Water scarcity. The End of Abundance

Amazon

In a past of abundance, we had clean water to meet our demands for showers, pools, farms and rivers. Our laws and customs did not need to regulate or ration demand. Over time, our demand has grown, and scarcity has replaced abundance. We don’t have as much clean water as we want. We can respond to the end of abundance with old ideas or adopt new tools specifically designed to address water scarcity. In this book, David Zetland describes the impact of scarcity on our many water uses, how the institutions of abundance fail in scarcity, and how economic ideas and tools can help us direct water to its highest and best use. Written for non academic readers, The End of Abundance provides examples, insights and ideas to anyone interested in the management of our most precious resource.

David Zetland blogs at Aquanomics with a libertarian, market-driven approach to water. He argues water should be priced fairly but not subsidized. In a recent post he mentioned that water in Riyadh is subsidized 90%. People thus use enormous amounts of it. This leads to shortages and water being supplied only one day in four or five.

This method of “preventing” shortage is harmful for equipment and inconvenient for customers who need to use water tanks during service cuts.

Riyadh is the capital city of nearly 5 million people in a country with a per capita income of $16,000, but it’s crippled by an unsustainable, populist, inefficient policy that promises gold and delivers rubbish. I don’t know whether to laugh or cry at this level of stupid.

Bottom Line: Poor water management wastes time, money and water. Better to have fair prices that cover service costs and prevent shortages.

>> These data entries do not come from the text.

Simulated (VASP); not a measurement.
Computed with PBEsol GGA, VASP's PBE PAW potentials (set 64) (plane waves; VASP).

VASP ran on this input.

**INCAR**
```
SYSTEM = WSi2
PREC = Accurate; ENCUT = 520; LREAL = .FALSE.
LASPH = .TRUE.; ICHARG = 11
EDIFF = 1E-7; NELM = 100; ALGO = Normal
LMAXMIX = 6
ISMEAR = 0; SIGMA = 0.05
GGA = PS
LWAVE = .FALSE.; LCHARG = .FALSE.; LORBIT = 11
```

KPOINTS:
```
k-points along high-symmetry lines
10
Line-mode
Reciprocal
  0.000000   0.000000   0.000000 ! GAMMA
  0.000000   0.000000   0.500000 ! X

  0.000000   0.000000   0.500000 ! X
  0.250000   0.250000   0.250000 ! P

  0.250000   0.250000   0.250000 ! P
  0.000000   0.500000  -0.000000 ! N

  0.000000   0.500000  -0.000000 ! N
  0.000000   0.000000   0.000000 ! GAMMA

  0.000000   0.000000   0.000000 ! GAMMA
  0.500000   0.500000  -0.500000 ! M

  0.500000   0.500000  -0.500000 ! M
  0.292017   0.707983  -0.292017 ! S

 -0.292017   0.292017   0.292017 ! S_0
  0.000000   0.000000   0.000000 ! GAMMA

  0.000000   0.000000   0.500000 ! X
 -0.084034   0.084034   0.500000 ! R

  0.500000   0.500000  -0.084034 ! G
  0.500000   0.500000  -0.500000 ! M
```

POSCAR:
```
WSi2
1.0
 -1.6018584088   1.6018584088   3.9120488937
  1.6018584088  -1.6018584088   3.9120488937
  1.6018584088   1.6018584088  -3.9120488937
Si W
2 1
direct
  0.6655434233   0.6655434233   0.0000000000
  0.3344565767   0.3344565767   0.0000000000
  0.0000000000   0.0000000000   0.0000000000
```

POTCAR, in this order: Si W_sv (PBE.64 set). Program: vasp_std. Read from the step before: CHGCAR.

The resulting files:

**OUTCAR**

Well, it would be populist (and still dumb) if everyone suffered equally from the shortages. But I’m guessing the Saudi royal family can get as much water as they want anytime they want. But his main point is quite accurate. Providing ultra-cheap subsidized water to mollify the rabble creates major inefficiencies and shortages. And to do so in a desert is mind-numbingly stupid.

Water needs to be available and affordable for all. But how do we do this in a world with an increasing population and areas that are becoming arid due to climate change?

One comment

  1. Many of Utah’s water policies seem strange to people from, say, southern California, where the policy is to steal import water from as many other places as necessary to meet insatiable demand. Utah treats water as a scarce resource – the right to use it can be bought and sold on the open market.

    The system isn’t perfect. Water rights have been oversold. If everyone who owned them used them, the aquifers would dry up. So the state is aggressively enforcing its “use it or lose it” policy – unused water rights revert to the state.

    This in turn leads to use for the sake of use, which leads to (sometimes ridiculously) wasteful practices. You can often see farmers irrigating their fields in the pouring rain.

    There is also tension between agriculture and residential real estate, since it takes 4 acre feet of water to irrigate an acre of land for a year, and that’s enough water to support four homes. Houses being more valuable than food (in the current market), there is a great deal of pressure to stop growing and start building. But food has to come from somewhere!